It pays to forward contract corn and soybeans, rather than selling them at harvesttime.
However, storing the crop from harvest until the following July or later rarely pays.
Those are two conclusions of Erlin Weness, farm management educator with the University of Minnesota Extension Service. He bases his conclusions on marketing data from the past 25 years.
"The best time historically to forward price is April, May and June," says Weness. "My data shows that an average farm would have made $21 more per acre by forward pricing corn the first week in April, May and June, rather than selling at harvest. Forward pricing soybeans would have resulted in $8 more per acre than selling at harvest. This is based on data from 1983 to 1999, at Worthington, MN."
On the other hand, Weness cites data that show waiting until July or later to sell is not profitable. From 1974 to 1999, the average increase in the price of corn from harvest until July was 19 cents per bushel. However, the storage cost was an estimated 32 cents per bushel.
Weness says corn prices went up 60% of the time by 47 cents per bushel for a storage return of about 15 cents per bushel or $22.50 per acre. However, prices went down 40% of the time by an average of 36 cents per bushel. Adding this to the storage cost of 32 cents per bushel resulted in a total loss of 68 cents per bushel or about $102 per acre.
Soybeans show a similar pattern, notes Weness. With eight-month storage costs of 48 cents per bushel, losses were over $48 per acre in years when prices fell. This was not enough to offset the years when prices increased.
"We have to sell sooner in the marketing year," says Weness. "Storage returns on corn are very hard to capture. Anytime you can get a price that is more than four cents per month per bushel, you had better be emptying bins."
It is a little easier to capture storage returns on soybeans, says Weness. The best months to sell are January through May 15; holding into July usually doesn't pay.
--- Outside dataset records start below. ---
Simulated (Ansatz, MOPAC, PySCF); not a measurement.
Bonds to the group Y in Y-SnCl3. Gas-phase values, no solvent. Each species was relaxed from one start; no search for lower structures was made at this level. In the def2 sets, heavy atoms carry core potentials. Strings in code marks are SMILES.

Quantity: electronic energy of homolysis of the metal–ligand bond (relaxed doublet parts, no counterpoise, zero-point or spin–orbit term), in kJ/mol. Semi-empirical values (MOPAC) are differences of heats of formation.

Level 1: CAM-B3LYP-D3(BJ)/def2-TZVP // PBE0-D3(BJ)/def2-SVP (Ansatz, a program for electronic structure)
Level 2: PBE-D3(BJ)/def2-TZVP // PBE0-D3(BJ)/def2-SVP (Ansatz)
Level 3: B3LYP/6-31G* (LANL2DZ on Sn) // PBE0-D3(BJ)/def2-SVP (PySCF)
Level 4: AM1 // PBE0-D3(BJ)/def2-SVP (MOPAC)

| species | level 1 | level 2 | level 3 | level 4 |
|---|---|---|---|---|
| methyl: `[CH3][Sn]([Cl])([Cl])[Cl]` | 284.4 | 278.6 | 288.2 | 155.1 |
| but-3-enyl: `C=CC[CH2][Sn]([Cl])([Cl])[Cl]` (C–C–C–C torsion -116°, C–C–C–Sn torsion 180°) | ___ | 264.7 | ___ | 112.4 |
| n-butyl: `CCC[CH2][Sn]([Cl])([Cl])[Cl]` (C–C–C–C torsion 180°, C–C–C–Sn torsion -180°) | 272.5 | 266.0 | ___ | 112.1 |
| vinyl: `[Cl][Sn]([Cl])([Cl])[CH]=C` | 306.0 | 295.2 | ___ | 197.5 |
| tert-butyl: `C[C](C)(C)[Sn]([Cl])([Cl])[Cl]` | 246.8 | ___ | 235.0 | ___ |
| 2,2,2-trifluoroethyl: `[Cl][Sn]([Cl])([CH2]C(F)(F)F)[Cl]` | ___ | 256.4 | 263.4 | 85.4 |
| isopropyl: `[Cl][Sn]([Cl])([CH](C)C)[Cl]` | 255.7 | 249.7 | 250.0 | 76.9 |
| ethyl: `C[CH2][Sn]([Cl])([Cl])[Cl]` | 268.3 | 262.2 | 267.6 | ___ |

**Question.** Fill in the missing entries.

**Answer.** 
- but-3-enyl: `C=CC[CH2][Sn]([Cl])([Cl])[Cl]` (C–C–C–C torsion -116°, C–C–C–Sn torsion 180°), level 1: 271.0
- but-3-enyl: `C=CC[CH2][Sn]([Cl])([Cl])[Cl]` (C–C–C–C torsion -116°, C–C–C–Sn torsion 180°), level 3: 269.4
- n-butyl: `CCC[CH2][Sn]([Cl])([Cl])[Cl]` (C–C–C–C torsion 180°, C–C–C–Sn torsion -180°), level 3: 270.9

The best marketing plans, says Weness, are based on historic probabilities of price occurrence, seasonality of prices and normal price ranges. "Each year, many producers try to outguess the market and fail," he points out. "Playing the long-term odds will make you right 60 to 75% of the time, which is far better than seat-of-the-pants guessing. Put a plan in place for the 2000 and 2001 crop now, if you haven't done so."